This is a fitness blog and I’m a PT and group exercise instructor so my main job is very much training focused / related. Yet this blog and a vast majority of the online coaching I do is very much nutrition and mindset based.
Here’s why.
You know when you think about getting fit you think the actual exercises you do, how many reps, training splits, the amount of weight lifted, the ratio or cardio to strength training – all that jazz – is going to be the most important part of getting results? Well, it’s not that it isn’t important it’s just not as important as you think it is.
If you are already very fit and active and you want to improve in one specific area or you have a very specific goal to train for then the details of your training will matter much more, if you want to work on doing a pull up, doing legs every day won’t help much.

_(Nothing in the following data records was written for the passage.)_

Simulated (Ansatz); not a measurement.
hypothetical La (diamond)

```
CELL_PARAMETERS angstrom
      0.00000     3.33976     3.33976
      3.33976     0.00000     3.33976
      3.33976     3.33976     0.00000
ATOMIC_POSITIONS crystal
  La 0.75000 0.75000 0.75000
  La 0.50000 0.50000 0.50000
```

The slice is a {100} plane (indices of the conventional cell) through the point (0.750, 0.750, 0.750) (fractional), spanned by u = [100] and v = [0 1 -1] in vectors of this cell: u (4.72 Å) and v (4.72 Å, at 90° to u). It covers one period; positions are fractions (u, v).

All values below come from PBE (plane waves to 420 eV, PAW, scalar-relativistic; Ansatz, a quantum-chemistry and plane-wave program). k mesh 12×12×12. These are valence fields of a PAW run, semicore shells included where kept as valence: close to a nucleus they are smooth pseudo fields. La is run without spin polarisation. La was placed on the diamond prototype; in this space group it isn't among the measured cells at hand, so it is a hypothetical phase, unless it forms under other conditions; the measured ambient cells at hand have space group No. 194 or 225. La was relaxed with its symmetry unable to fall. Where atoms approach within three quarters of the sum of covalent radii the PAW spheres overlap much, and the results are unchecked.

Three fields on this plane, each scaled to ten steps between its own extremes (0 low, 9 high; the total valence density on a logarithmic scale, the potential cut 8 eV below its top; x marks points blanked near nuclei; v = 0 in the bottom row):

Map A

If you’re starting to get more active, want to drop weight, improve your health, feel better in yourself, then the actual specifics of what you do are going to be more based what you enjoy and what you feel comfortable doing right now. In my mind, what’s the point of trying to force people to do an ‘ideal’ training plan if they hate it, are too nervous to go into that area of the gym yet, haven’t quite got to grips with the movement patterns? Would some modified moves and a more simplified program that helps them gain confidence be a better starting point? of course. If someone prefers classes or using resistance machines over free weights and incorporating those things mean they train then why wouldn’t we incorporate them?
If you’re meant to do a legs session, a push session and a pull session a week and one day you really cannot face doing legs but you’d be up for a second push session then, you know what, the world won’t end and you won’t end up some weird uneven specimen for it.
Basically training has so many benefits and it’s an important element of our fitness and health but it doesn’t need to be over thought or cause dramatic stress. Whilst I think it’s useful to encourage people to do it via blogs, detail adds only so much value.
Secondly with training most people is simple. If it’s a live PT you do what the PT says (with various levels of moaning), away from sessions when given a training plan (or if it’s online training) people tend to follow the plan as given. You say do squats, they’ll squat.
Nutrition advice, not so much. For the majority of us, food is so much more emotive. Whilst training certainly acts as an anchor and stress reliever for many it doesn’t tend to have the same emotional pull as food does. So when you say to someone here’s a training plan it’s generally not questioned. Talking about calorie deficits, not needing to cut out food groups, the importance of actually eating carbs, why it’s ok to have chocolate, why ‘clean foods’ don’t really exist. These are concepts so intricately engrained into our culture that push back is much more likely with the nutrition side of things.
Same with mindset, even if someone accepts what you say about food or say the importance of resting when injured rather than pushing through, it’s much harder to act on it and go against ingrained instincts.
So it’s not that training is easy to do or not important, it’s that once you get started doing something – anything – it’s often the most straightforward unemotive part of health and fitness. You soon start to see benefits beyond the physical and form habits. It’s that diet and motivation and mindset around health is a much more challenging area for the majority of people, whether that be people new to fitness or very experience people (PTs have to convince people not to train some days a lot more than you might think).
For this reason the topics I choose to write about are often diet and mindset based because they are the areas where I think people often need reminders and support and clear information to help make informed decision with regards to their fitness. When I do write about training I try to keep it to posts that will be useful to people, what to expect from classes, at the gym, what to pack in a gym bag and so on – practical things that might help someone train, because if they’re already training and don’t want to pay for a PT or coach they’re probably happy enough with what they’re doing and I’m not sure how useful a bunch of generic training sessions would be.